Cant imagine what you mean - as in fly over charts???.
if you can post up some diagrams it may help to explain what you think is possible
By navigate through charts, I'm just thinking of a way to get a better overview of many charts at the same time.
Okay, in details:
I'm a DBA and one of my task is to follow database resources consumption. One of them is the CPU consumed by processes/sessions - which gives a good overview of the database health. Now 2D charts are not really simple to analyze since there can be hundreds of sessions => hundreds of curves of different colors at the same time
(x axis: time, y axis: cpu consumption) ?!?

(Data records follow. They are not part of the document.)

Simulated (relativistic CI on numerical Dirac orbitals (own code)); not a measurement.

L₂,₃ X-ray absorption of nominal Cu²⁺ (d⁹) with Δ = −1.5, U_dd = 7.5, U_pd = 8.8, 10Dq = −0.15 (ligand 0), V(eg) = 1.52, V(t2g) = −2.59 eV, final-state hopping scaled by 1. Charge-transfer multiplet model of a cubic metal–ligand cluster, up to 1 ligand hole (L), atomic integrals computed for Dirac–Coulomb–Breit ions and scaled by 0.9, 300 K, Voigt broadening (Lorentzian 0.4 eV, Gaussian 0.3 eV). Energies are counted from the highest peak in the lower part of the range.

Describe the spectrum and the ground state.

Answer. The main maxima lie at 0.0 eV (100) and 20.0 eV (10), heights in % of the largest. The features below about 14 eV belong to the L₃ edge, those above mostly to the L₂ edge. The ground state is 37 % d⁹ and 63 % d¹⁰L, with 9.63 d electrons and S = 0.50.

Now I imagine a sessions overview with bar-charts (2D) :
- x axis: sesions
- y axis: cpu consumption
[pre]
^
| | |
| | | |
||||__>
1 2 3
[/pre]
legend:
session 1 consumed 2 units of cpu at max
sessions 2 and 3 consumed 2 units of cpu at max
a bar is as high as the maximum cpu consumptin in a window of say 1 hour, and a dot (or color change) denotes the current cpu consumption.
Now with a key or the mouse: I can make the camera move around the chart to discover my third dimension: z axis = time
In the previous bar-chart, the time axis is not visible, but in fact "it goes inside the screen".
The rotation of the camera will allow me to have something like that:
[pre]
sessions
/
Cpu /
^ / x
| / xxxx x
sessi|n 2/xxxx xxxxx
| / . …
| / … … …
session 1|/.____________> time
[/pre]
Hope it's clearer now
In that case, why dont you play with terrain data and texture splatting on the terrain. The texture splatting could be use to put thick lines down the terrain to separate the legends, even to colour in traffic light warnings
In fact, if you wanted to do it over time, you could use LLama's terra continous terrain … This could allow you to continously fly over the terrain in real time
Haha, that would be the most awesome application of my terrain code ever… tracking CPU usage for DBAers…
Seriously though… if you just need flat graphs put them on a texture… don't worry too much about memory consumption and such.
If you convert the graphs to real object though, you could do some 3D effect (have the bars and lines etc. stick out of the chart a bit) wich could actually be good for the interface (when you'll look at them from an angle you'll get a better impression that way I think).